Defining who she is apart from the claustrophobic relationships she maintains with her divorced parents emerges as a critical element in Izzy’s emotional growth. Now she is being dropped off at the mall to spent four whole hours with just her friends. The moment she steps away from her parents’ world, she feels liberated. She handles the guilt and the feeling of euphoria in at last being herself. The irony is that while at the mall, being herself, Izzy has her encounter with store security.
“This is a store for those who…can afford it […] My job is to remove possible…threats.”
The awkward, subtly hostile encounter with the store security guard exposes Izzy to how white America perceives her. Despite her biracial identity, here Izzy is defined as a Black kid and, as such, as a security problem. Here, Izzy experiences for the first time the reality of racial profiling. The stammer of the guard, suggested by the series of dots, reveals how carefully he is trying to avoid saying the obvious: that these two 11-year-olds are perceived as a threat only because of the color of their skin.
“I get so excited I let go of the balloons—about a zillion red, yellow, blue, purple, and green rubber globes bobble all over the ceiling. Bobbling—exactly how I feel.”
Love, not hate, exhilarates Izzy. Izzy celebrates the love between John Mark and her mother. In his elaborately staged, wonderfully romantic proposal, John Mark reveals to Izzy something she had yet to see in the relationship between her parents: genuine, unaffected, unironic love. She is giddy. This moment is far from the contentious squabbling of her own parents. As such, this marks Izzy’s initial movement toward her celebration of her expanding family.
“I like when I need the black keys—the flats and sharps. They make the music jump out and grab whoever gets to listen.”
Izzy explores her emerging awareness of the implications of her biracial identity by using the black and white keys of her piano. Here she stresses the flamboyant, edgy sounds of the black keys, a suggestion of her own growing appreciation of her Black identity through the vehicle of her class’s exploration of racism in America and their investigation into the legacy of Black poets. She has also been introduced to the Black music that Anastasia shares with her. She is still, however, evolving toward her concept of harmony between and among the black and white keys.

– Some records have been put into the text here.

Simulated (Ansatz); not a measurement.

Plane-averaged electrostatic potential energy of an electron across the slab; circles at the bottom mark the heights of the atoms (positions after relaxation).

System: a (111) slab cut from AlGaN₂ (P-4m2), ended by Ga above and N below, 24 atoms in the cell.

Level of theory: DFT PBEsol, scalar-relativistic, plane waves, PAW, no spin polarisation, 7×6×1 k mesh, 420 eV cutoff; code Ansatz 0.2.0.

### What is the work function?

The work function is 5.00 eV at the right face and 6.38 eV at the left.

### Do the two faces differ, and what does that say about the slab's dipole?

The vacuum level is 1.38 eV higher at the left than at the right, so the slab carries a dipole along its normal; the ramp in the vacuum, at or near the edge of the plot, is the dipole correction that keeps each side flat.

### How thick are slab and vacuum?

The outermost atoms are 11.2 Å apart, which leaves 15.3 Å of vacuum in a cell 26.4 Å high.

“The boring old men in the paintings that line the walls remain stiff and unsmiling—sorta how a part of me feels. Does that make me an awful human being? I think it does.”
Izzy is still struggling to grasp the reality of her expanding family. She is uncertain over how to read Anastasia. Because she is still coming to terms with Anastasia, Izzy is uncertain over how to react to witnessing her father’s staid and perfectly tempered proposal in the fancy steakhouse. Unlike John Mark’s proposal, this proposal lacks the crazy energy and unaffected love of the Waffle House proposal. Part of Izzy’s education centers on her coming to terms with her expanding family and, in turn, appreciating the depth of love her father feels for his new fiancée, despite his straitlaced and buttoned-down proposal.
“There’s really no hiding place in sight, so I press against the wall of the building, in the middle of a bed of freshly planted tulips and daffodils. I pull my jacket close—the storm is like liquid fury. Exactly how I feel.”
Izzy is furious at her parents. Izzy’s father has just called the cops on her mother because she is running late for the exchange at the mall. Izzy cannot take the emotional stress. She bolts from the ugly scene between her parents and runs out into the rain into the parking lot, where she ends up standing in the mall’s garden. Like the tulips and daffodils, Izzy is herself a budding flower, growing in awareness even if that awareness includes rage.
“I also realize that while I was playing, not even once did I think about weddings. Not once—in, like, an hour. Woop, woop.”
As her parents continue to feud over their conflicting weddings, Izzy increasingly finds comfort and refuge in her piano. As she practices the piano, the music becomes her refuge, her place apart. Izzy must learn that the piano cannot protect her, and, in the end, she will make her peace with the dynamics of her new family. For now, music is her solace.
“So you’re saying that the pretty part of me came from my mom, and if I weren’t pretty, then that would have come from my dad?”
A white kid who has a crush on Izzy awkwardly tries to compliment Izzy after meeting her mother by saying that he had no idea Izzy was biracial and that biracial girls, with their exotic looks, are so pretty. Izzy, increasingly more sensitive over her identity, quickly challenges the boy’s unintentional racism: that she gets her looks from her white side. The white kid stumbles with an apology, but the point is clear. Izzy has begun to develop her sensitivity over her complicated identity.
“The sky is blue. I know my piece. I’m ready.”
Every childhood has a moment that marks its end. Although Izzy has no way of knowing it, this moment, when she and her soon-to-be stepbrother are about to leave early to stop and get ice cream on the way to the recital hall, will be her last moment of such complete and simple integrity. This is the moment that marks the end of her innocence and her faith in the simple and clean logic of a world she knows. The encounter with the Cincinnati cops will forever mark the end of Izzy’s assumptions about the world and her place within it.
“I feel like my ears are hearing another language or something. And some lady is still pointing her gun at me! I want to say he just bought me an ice cream—but they told me not to breathe and that means no talking.”
Izzy’s confused reaction to the sudden intrusion of the police and her terror over having a gun pointed at her for no evident reason or explanation marks the beginning of her adult awareness. It is as if the police are speaking a language she does not know, the language of racism and bigotry. A young girl who loves language and even invents words, Izzy is suddenly effectively silenced.
“Tragedy often brings togetherness.”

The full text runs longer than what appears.